Learning Breeds Understanding: 10 Relevant Reads
If you want to understand the meaning of words, read the dictionary. If you’re interested in current events, pick up a newspaper. A major part of understanding is learning, and we can learn even more from reading others’ experiences. Newspapers and news stations are flooded with reporting on protests and riots; if you want to better understand the reasoning behind what’s going on in the nation’s streets, here are ten books, essays, and articles worth reading.
The Fire Next TIme, by James Baldwin
A national bestseller when it first appeared in 1963, this book galvanized the nation and gave a passionate voice to the emerging civil rights movement. At once a powerful evocation of James Baldwin’s early life in Harlem and a disturbing examination of the consequences of racial injustice, the book consists of two “letters,” written on the occasion of the centennial of the Emancipation Proclamation, that exhort Americans, both black and white, to attack the terrible legacy of racism. As Esquire magazine says, “Arguably the most staggering thing about this staggering book is how little has changed in the many years since it arrived in 1963.”
White Fragility: Why It’s So Hard for White People to Talk About Racism, by Robin DiAngelo
This New York Times best-selling book explores the counterproductive reactions white people have when their assumptions about race are challenged, and how these reactions maintain racial inequality. Antiracist educator Robin DiAngelo deftly illuminates the phenomenon of white fragility – referring to the defensive moves that white people make when challenged racially and characterized by emotions such as anger, fear, and guilt, and by behaviors including argumentation and silence, which prevent any meaningful cross-racial dialogue. This book promotes introspection, an integral part of anti-racism, and looks inward at one’s own complicity in our broken systems.
The New Jim Crow: Mass Incarceration in the Age of Colorblindness, by Michelle Alexander
Praised by Harvard Law professor Lani Guinier as “brave and bold,” this book directly challenges the notion that the election of Barack Obama signals a new era of colorblindness. With dazzling candor, legal scholar Michelle Alexander argues that “we have not ended racial caste in America; we have merely redesigned it.” By targeting black men through the War on Drugs and decimating communities of color, the U.S. criminal justice system functions as a contemporary system of racial control—relegating millions to a permanent second-class status—even as it formally adheres to the principle of colorblindness. In the words of Benjamin Todd Jealous, president and CEO of the NAACP, this book is a “call to action.” Alexander’s work tore open a hole in our nation’s understanding of criminal justice, leading to the creation of The Marshall Project and a $100 million investment in the nascent Art for Justice Fund.

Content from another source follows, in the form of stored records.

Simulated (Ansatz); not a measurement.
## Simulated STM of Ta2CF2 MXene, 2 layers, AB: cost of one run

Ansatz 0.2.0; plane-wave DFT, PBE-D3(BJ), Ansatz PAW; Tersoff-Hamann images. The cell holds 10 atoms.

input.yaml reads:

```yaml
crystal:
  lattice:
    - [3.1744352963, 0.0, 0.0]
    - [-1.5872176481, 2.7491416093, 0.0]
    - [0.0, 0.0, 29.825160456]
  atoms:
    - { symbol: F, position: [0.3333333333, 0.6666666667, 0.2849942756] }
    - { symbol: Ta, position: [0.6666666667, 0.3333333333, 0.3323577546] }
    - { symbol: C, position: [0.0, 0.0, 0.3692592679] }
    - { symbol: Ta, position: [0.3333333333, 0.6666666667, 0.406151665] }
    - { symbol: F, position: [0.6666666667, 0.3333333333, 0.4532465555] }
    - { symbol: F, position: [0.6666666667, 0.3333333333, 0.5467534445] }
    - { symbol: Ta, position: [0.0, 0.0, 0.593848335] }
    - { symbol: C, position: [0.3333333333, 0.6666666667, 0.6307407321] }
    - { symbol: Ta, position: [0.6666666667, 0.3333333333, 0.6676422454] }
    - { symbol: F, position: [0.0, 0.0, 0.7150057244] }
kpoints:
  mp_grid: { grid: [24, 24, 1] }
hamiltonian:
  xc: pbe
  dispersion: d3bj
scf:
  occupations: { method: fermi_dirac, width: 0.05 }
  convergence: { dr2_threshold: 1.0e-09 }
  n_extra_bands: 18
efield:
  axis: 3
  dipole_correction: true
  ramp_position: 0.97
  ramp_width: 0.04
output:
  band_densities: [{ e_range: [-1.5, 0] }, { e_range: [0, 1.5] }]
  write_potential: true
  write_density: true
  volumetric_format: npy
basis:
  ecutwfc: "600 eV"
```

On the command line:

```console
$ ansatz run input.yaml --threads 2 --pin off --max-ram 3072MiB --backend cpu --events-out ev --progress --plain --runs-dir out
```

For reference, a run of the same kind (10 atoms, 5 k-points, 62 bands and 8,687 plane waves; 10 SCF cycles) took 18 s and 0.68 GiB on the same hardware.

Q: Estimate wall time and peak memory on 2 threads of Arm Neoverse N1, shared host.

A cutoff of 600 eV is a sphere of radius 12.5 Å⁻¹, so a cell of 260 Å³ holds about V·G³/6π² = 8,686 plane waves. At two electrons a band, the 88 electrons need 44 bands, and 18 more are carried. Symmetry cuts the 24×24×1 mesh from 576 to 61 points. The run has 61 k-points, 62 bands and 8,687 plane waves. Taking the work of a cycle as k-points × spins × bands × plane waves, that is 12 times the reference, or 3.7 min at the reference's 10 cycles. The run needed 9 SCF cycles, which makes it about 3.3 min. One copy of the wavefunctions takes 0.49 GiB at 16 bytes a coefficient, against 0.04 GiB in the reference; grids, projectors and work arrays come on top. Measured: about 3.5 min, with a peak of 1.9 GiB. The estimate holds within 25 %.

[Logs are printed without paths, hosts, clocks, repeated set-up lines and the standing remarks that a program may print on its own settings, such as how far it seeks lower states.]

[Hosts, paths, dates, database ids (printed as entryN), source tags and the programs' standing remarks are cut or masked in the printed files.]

Policing the Colony: From the American Revolution to Ferguson
Adapted from Chris Hayes’s book, this essay covers the protests in Ferguson, Missouri. It details the humiliations inherent in street policing and how the city of Ferguson explicitly designed its policing programs to produce revenue rather than protect public safety.
How to Be an Antiracist, by Ibram X. Kendi
Not being racist and being antiracist are different things. Antiracism is a transformative concept that reorients and re-energizes the conversation about racism. With groundbreaking vision and revelatory clarity of purpose, Kendi argues that to reject racism is insufficient–rather, one must practice antiracism, which demands “persistent self-awareness, constant self-criticism, and regular self-examination.” At its core, racism is a powerful system that creates false hierarchies of human value; its warped logic extends beyond race, from the way we regard people of different ethnicities or skin colors to the way we treat people of different sexes, gender identities, and body types. In How to Be an Antiracist, Kendi takes readers through a widening circle of antiracist ideas—from the most basic concepts to visionary possibilities—that will help readers see all forms of racism clearly, understand their poisonous consequences, and work to oppose them in our systems and in ourselves.
Invisible Man by Ralph Ellison
A first novel by an unknown writer, it remained on the bestseller list for sixteen weeks, won the National Book Award for fiction, and established Ralph Ellison as one of the key writers of the century. Invisible Man addresses many of the social and intellectual issues faced by the African Americans in the early twentieth century, including black nationalism, the relationship between black identity and Marxism, and the reformist racial policies of Booker T. Washington, as well as issues of individuality and personal identity. The nameless narrator of the novel describes growing up in a black community in the South, attending a Negro college from which he is expelled, moving to New York and becoming the chief spokesman of the Harlem branch of “the Brotherhood”, and retreating amid violence and confusion to the basement lair of the Invisible Man he imagines himself to be. The book is a passionate and witty tour de force of style, strongly influenced by T.S. Eliot’s The Waste Land, Joyce, and Dostoevsky.
Violent Protests Are Not the Story. Police Violence Is
If you’re looking for a quick read, this short Vox article explains how the racism inherent in the U.S. criminal justice system provided the tinder for the current protests to explode nationwide.
They Can’t Kill Us All: Ferguson, Baltimore, and a New Era in America’s Racial Justice Movement, by Wesley Lowery
A deeply reported book that brings alive the quest for justice in the deaths of Michael Brown, Tamir Rice, and Freddie Gray, offering both unparalleled insight into the reality of police violence in America and an intimate, moving portrait of those working to end it. Conducting hundreds of interviews during the course of over one year reporting on the ground, Washington Post writer Wesley Lowery traveled from Ferguson, Missouri, to Cleveland, Ohio; Charleston, South Carolina; and Baltimore, Maryland; and then back to Ferguson to uncover life inside the most heavily policed, if otherwise neglected, corners of America today. What emerges is a piercing analysis of how racist policing rots community life from the inside out, as well as a poignant portrait of the new generation of activists fighting for a better future.
In Defense of Looting
An interesting look at looting versus protesting. In challenging the widely accepted notion that the civil rights movement was non-violent, and that its non-violence predicated its limited successes, Vicky Osterweil flatly lays out the practical, tactical, and political benefits of rioting and looting.
The End of Policing, by Alex Vitale
Recent weeks have seen an explosion of protest against police brutality and repression. Among activists, journalists and politicians, the conversation about how to respond and improve policing has focused on accountability, diversity, training, and community relations. Unfortunately, these reforms will not produce results, either alone or in combination. The core of the problem must be addressed: the nature of modern policing itself. This book examines the broken status quo of modern policing and, more importantly, proposes an alternate vision for what community-based law enforcement could look like.